The sequel expanded the roster to four characters and introduced the alien transformation mechanic that would define the series. Metal Slug 2's visual spectacle surpassed the original with mummies, tanks, and elaborate boss sequences — though its legendary slowdown was addressed in the bug-fixed Metal Slug X revision.
The Game Boy sequel that established Wario as one of Nintendo's most inventive platformer protagonists. Wario Land 2's invulnerability mechanic — Wario can't die, but getting hurt transforms him in useful ways — and its multiple branching story paths through the same levels encouraged complete exploration and replay.
Nintendo's snowboarding game built physics-based trick mechanics and courses designed around realistic mountain topography into a package that felt fundamentally different from the arcade snowboarders competing for the same market. The Legendary Eagle course remains one of the most technically impressive N64 tracks — a long, branching descent that rewards knowledge of its hazards and delivers a genuine sense of mountain speed that was unmatched on home hardware in 1998.

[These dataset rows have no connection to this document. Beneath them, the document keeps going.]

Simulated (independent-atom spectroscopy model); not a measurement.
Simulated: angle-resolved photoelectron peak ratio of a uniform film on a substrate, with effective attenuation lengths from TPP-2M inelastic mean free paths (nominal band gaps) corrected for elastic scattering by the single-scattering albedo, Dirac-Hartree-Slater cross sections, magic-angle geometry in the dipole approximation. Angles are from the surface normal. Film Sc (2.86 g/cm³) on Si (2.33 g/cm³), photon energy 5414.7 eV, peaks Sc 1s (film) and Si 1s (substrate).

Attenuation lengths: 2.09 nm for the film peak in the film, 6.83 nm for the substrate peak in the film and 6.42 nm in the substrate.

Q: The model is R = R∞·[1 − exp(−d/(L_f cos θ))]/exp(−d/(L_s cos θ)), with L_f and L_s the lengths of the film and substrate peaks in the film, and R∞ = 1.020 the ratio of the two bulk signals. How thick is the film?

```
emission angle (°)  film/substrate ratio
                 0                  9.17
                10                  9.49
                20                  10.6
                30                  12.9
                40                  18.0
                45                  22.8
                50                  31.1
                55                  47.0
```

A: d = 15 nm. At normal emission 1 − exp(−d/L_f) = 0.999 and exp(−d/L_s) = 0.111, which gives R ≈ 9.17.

Square's survival horror RPG blends cinematic storytelling with turn-based combat and real-time enemy positioning in a mitochondrial horror story set across New York City — from Carnegie Hall to the Natural History Museum. The Active Time Battle-derived combat system, where protagonist Aya Brea repositions mid-combat to optimize attacks and avoid enemy abilities, created a genuinely novel hybrid that neither pure RPG nor pure horror games had attempted before.
Factor 5's landmark N64 flight action game — pilot iconic Star Wars vehicles across 16 missions recreating battles from the original trilogy, with an Expansion Pak mode that pushed N64 hardware to its visual limit.
The first Pokemon game to bring the franchise to 3D. Pokemon Stadium let players transfer their Game Boy teams to battle on the N64 in glorious rendered combat, watch Pokemon move realistically, and prove their mastery across five cups. The Stadium mode, Gym Leader Castle, and beloved minigames made it essential.
The light-gun arcade shooter that became the Dreamcast's best peripheral showcase. House of the Dead 2's branching narrative paths, cooperative two-player zombie-blasting, and gloriously cheesy voiced cutscenes — 'Goldman! Suffer like G did?' became gaming's most quoted bad dialogue — made it essential for Dreamcast party sessions.
The party game that defined competitive friendship destruction. Mario Party's board game structure combined with 50 minigames created an entirely new genre. The N64 game that turns any gathering into a lively tournament, complete with Bowser stealing stars and the infamous stick-spinning mini-games.
The definitive digital adaptation of the Pokémon card game for Game Boy Color. Featuring 226 cards and a complete campaign against eight Club Masters, the Pokémon TCG GB introduced millions of players to the strategic depth of the physical card game in a format accessible without needing cards or an opponent.
Sonic's first fully realized 3D platformer and the Dreamcast's defining launch title brought six playable characters — each with distinct gameplay styles — a sprawling adventure hub world, and the Chao Garden life-simulation system into what became the most content-rich Sonic game ever released. Sonic Team's ambition occasionally outpaced the hardware's capabilities, but the sheer energy of the speed stages and the scope of the game's construction left an impression that defined what 3D Sonic could aspire to be.
The N64 dinosaur hunter sequel with some of the most memorable weapons in FPS history. Turok 2's Cerebral Bore — a tracking rocket that drills into enemies' skulls — became legendary, and its expansive levels, diverse enemies, and cooperative multiplayer made it the definitive Turok experience despite brutal early-game difficulty.
DMA Design's creative N64 puzzle-platformer where players control a microchip that possesses animal robots. Each animal — from bulldogs to polar bears to hamsters — has unique abilities needed to solve environmentally distinct puzzles. Space Station Silicon Valley's humor, inventiveness, and the chip-possession mechanic made it one of N64's most original games.
A direct predecessor to the Grand Theft Auto open-world formula from the same studio, Body Harvest drops a time-traveling soldier into sprawling free-roaming environments spanning multiple eras of human history under alien invasion. DMA Design's ambitious scope — hijack any vehicle, explore vast maps, battle massive alien bosses — resulted in a game rougher than its ambitions but historically fascinating as the missing link between top-down GTA and the 3D open-world games that followed.